You have taken the first step. The weeds have been removed and the amended soil is ready for planting. Why, for a miniature garden, does there seem to be so much space that needs to be filled? What to do next? Well, I discovered the answer to that question this past weekend and here is my story.
We were on a family vacation and while staying at the hotel, I had the pleasure of spending an afternoon with my three-year-old granddaughter. It was time to read Avery a story, but the room didn’t seem comfy… like at grandma’s house. So, we pulled a blanket off the bed, threw it over the table, and added a few pillows. Once we crawled into our fort and I began to read, a sense of security and a homey feeling came over us. Now you may be wondering how this story relates to the vast, open spaces of a mini garden?

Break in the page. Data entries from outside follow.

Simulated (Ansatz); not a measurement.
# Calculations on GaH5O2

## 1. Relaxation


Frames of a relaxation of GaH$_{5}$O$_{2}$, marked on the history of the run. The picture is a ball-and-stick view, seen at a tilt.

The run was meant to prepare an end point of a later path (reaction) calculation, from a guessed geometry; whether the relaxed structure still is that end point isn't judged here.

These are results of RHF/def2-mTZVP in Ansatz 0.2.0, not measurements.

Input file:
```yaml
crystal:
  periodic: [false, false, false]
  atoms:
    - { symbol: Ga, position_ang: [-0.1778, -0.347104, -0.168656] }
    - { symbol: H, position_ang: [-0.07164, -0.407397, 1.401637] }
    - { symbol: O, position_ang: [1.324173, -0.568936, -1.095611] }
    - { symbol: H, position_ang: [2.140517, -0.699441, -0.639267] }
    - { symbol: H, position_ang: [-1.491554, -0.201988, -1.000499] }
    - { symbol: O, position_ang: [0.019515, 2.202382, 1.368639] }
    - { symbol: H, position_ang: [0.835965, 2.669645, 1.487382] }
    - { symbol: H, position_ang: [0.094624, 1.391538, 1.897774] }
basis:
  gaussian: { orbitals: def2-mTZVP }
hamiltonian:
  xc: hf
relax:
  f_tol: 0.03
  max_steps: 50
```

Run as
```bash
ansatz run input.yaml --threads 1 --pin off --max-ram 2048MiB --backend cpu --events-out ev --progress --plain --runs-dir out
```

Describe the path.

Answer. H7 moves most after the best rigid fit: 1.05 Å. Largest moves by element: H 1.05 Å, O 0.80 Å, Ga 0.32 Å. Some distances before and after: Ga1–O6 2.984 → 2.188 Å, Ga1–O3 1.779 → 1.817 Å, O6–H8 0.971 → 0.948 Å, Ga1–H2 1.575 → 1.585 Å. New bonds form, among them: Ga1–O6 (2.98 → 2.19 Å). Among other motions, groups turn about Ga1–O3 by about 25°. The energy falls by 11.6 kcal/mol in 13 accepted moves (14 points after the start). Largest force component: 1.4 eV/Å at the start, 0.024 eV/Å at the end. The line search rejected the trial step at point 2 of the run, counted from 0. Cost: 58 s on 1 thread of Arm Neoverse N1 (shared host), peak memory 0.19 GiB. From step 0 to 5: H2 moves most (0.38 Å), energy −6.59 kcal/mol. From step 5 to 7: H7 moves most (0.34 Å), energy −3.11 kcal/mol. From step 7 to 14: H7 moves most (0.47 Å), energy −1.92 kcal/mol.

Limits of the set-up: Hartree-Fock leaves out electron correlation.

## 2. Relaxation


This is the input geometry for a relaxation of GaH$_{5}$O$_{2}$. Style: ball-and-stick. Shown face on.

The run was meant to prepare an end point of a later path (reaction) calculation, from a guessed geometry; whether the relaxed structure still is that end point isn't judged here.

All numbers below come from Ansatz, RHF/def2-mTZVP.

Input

As I was writing this article and focusing on the space element of design, I began to remember that comfortable feeling of the fort. Why can’t fences mimic the same feeling as the blanket thrown over the table? Fences are able to become boundaries, make interesting garden backdrops, and establish a welcoming entrance… just like the fort. Time to investigate this concept a little further!
Why do mini gardens need boundaries? When a garden is skillfully divided, it becomes more appealing and provides a sense of security when the space is defined. You know where the garden begins and ends. Open fence designs work great to create boundaries while providing an illusion of a border, but still giving you viewing access to the entire miniature garden. Some fences are used to line the edges of a vegetable garden or flower bed. Of course, there are the fences that keep Piggy and Piglets or other farmyard animals from running away. All of these fences provide boundaries. When choosing a fence for your mini garden, determine if the border is going to blend into the garden’s landscape or become a focal point.
Fences, crafted from a variety of products, can make interesting backdrops while creating boundaries in your space. Consider the classic, white picket fence. Not only does it border the space surrounding the fairy cottage, but it is an attractive backdrop enhancing an old-fashioned mini garden full of color with blooming Erodiums or any collection of mini plants. In contrast the Birch Fence, with its twisted branches, delivers a fun and exciting backdrop that adds much texture to the space. This fence becomes a piece of art in the mini garden and it alone makes an impact.
Lastly, the fence can be used to welcome the fairies, pixies, elves, and even trolls while leading them to the garden or cottage. Border the front entrance with a fence. Add a gate with doors that open wide, create a walkway, and immediately the space’s function is to greet guests and make them feel at home. So, what will the function of your fence be? Will it provide boundaries, become a background, or welcome guests? Maybe it will act as all three?
Once you determine the function of your fence, then it is time to select the design and materials. In miniature gardens, the main choices of material to select from are wood, metal, and resin. Whether you are matching the garden’s landscape or added a touch of whimsy, keep in mind that this fence will become the “fort’ or comforting factor in your fairy garden.